Datalink document questions

Sun May 18 06:09:08 PDT 2014

Markus, François and all, hello.

This discussion reached a natural pause for breath last month.  I now realise that the datalink session is happening simultaneously with the New Technologies session which I'm chairing, so I won't be able to join in at that point.  Therefore I'd like to add a couple of remarks here which I'd expected to add during the session.

On 2014 Apr 29, at 12:17, Markus Demleitner <msdemlei at ari.uni-heidelberg.de> wrote:

> On Mon, Apr 28, 2014 at 12:32:59PM +0100, Norman Gray wrote:
>> leaves me, at least, with an incomplete picture.  Say this
>> identifier is ivo://foo/bar or http://example.org/bar (I presume
>> the standard is agnostic about which type of URIs it's servicing), 
>> 
>>  1. Is ivo://foo/bar the identifier for the dataset, or ...
>>  2. ...the identifier for a bag of metadata about the dataset?
> 
> I'd strongly suggest it's the dataset.  I expect the standard
> identifier coming in will be the PubDID ("Dataset Identifier"), where
> already the name suggests that it's the dataset that's referenced.

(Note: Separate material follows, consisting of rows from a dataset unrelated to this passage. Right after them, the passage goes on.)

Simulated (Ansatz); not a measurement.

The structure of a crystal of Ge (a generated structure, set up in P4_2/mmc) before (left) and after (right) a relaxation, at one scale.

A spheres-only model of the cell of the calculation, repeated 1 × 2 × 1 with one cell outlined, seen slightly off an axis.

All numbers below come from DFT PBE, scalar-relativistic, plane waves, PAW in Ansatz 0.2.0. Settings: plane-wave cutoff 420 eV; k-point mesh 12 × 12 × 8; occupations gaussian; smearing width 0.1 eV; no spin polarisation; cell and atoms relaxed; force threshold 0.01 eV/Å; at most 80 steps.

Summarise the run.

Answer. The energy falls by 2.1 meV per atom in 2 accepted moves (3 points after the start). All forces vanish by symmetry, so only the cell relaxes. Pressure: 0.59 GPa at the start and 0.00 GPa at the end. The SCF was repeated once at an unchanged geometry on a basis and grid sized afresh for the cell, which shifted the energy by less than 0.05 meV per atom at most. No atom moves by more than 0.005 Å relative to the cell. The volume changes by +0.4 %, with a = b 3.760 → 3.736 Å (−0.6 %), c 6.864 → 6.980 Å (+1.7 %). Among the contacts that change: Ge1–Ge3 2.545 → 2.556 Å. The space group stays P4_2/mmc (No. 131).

That seems very sensible.  'PubDID' doesn't currently appear in the document, so that's a pointer that might be added in a future revision.

This might be the place to resolve (for example) just what PubDID is.

Francois said:

>>> in papers?  Or, in other terms, if one were to give the 'author' of
>>> ivo://foo/bar would it be referring to the scientist who generated
>>> the data, or the datacentre that assembled the {link} information?
>> The author of the dataset is the scientist.
> Yes, but the name is created by the curator, or the datacenter. PubDID is created by the curator. Two copies of the same dataset at two different data centers share the same author but have different PubDIDs.

That's not what I would have expected, nor what I'd hope the dataset identifier would identify.

It seems reasonable for those two copies to have different PubDIDs (I suppose), but that obscures the fact that they are the 'same' dataset.  Perhaps they could be called two 'instances' of the same dataset, for example.

That seems to fit naturally in with...

>> in papers?  Or, in other terms, if one were to give the 'author' of
>> ivo://foo/bar would it be referring to the scientist who generated
>> the data, or the datacentre that assembled the {link} information?
> 
> The author of the dataset is the scientist.  The publisher metadata
> occurs in the registry record of the datalink service, if people care
> to create one.

The scientist doesn't care which datacentre is distributing the data.  Also, since we find ourselves automatically talking about _the_ dataset, singular, then the intuition is surely that this thing should have a single name.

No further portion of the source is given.